Re: test-tool: bloom: generate_filter for multiple string?

Derrick Stolee <stolee@xxxxxxxxx> · Thu, 31 Dec 2020 06:31:52 -0500

On 12/30/2020 10:54 PM, Đoàn Trần Công Danh wrote:
> 
> Hello,
> 
> I'm reading the code for Bloom Filter to see if arXiv:2012.00472
> could be an improvement.
> 
> I'm not sure if I'm missing something or it's our test-bloom generate_filter
> doesn't really support testing for multiple inputs.

It doesn't support creating a _realistic_ filter of the given size. The tests
at this level are more about keeping the filters consistent so we can trust
that we are not accidentally changing the hashing algorithm and its file format.

The test works if we provide multiple inputs, the problem is that the resulting
filter has a higher density of bits than we expect, since we didn't size it
according to the number of inputs.

> If I understand correctly, we should either:
> * allocate more entry for inputs; or
> * abort if argc != 3

Either approach would be fine. I wonder what your goal is for testing the
multiple inputs. Are you expecting a larger filter to demonstrate some
behavior that is not tested by a small filter?

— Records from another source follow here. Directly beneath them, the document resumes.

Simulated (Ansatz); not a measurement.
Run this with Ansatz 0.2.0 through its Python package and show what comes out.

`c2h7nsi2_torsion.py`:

> diff --git a/t/helper/test-bloom.c b/t/helper/test-bloom.c
> index 46e97b04eb..1026facc59 100644
> --- a/t/helper/test-bloom.c
> +++ b/t/helper/test-bloom.c
> @@ -68,12 +68,14 @@ int cmd__bloom(int argc, const char **argv)
>  	if (!strcmp(argv[1], "generate_filter")) {
>  		struct bloom_filter filter;
>  		int i = 2;
> -		filter.len =  (settings.bits_per_entry + BITS_PER_WORD - 1) / BITS_PER_WORD;
> -		filter.data = xcalloc(filter.len, sizeof(unsigned char));
>  
>  		if (argc - 1 < i)
>  			usage(bloom_usage);
>  
> +		filter.len = (settings.bits_per_entry * (argc - 2) + BITS_PER_WORD - 1)
> +			/ BITS_PER_WORD;
> +		filter.data = xcalloc(filter.len, sizeof(unsigned char));
> +

Whitespace issues aside, this is the right approach to make the filter grow with
the input.

>  		while (argv[i]) {
>  			add_string_to_filter(argv[i], &filter);
>  			i++;
> diff --git a/t/t0095-bloom.sh b/t/t0095-bloom.sh
> index 7e4ab1795f..6d83927c86 100755
> --- a/t/t0095-bloom.sh
> +++ b/t/t0095-bloom.sh
> @@ -67,6 +67,17 @@ test_expect_success 'compute bloom key for test string 2' '
>  	test_cmp expect actual
>  '
>  
> +test_expect_success 'compute bloom key for multiple string' '
> +	cat >expect <<-\EOF &&
> +	Hashes:0xb270de9b|0x1bb6f26e|0x84fd0641|0xee431a14|0x57892de7|0xc0cf41ba|0x2a15558d|
> +	Hashes:0x20ab385b|0xf5237fe2|0xc99bc769|0x9e140ef0|0x728c5677|0x47049dfe|0x1b7ce585|

Multiple hash outputs work already, helping us build confidence that our
hash algorithm hasn't changed.

> +	Filter_Length:3
> +	Filter_Data:45|ba|ac|

And this is the part of the output that you are changing.

> +	EOF
> +	test-tool bloom generate_filter "Hello world!" file.txt >actual &&
> +	test_cmp expect actual
> +'
> +

So, your suggested change has merit. I just wonder what value it provides on top
of the current implementation? If your goal is to create a way to inspect a full-sized
filter, then that would be interesting to explore.

Thanks,
-Stolee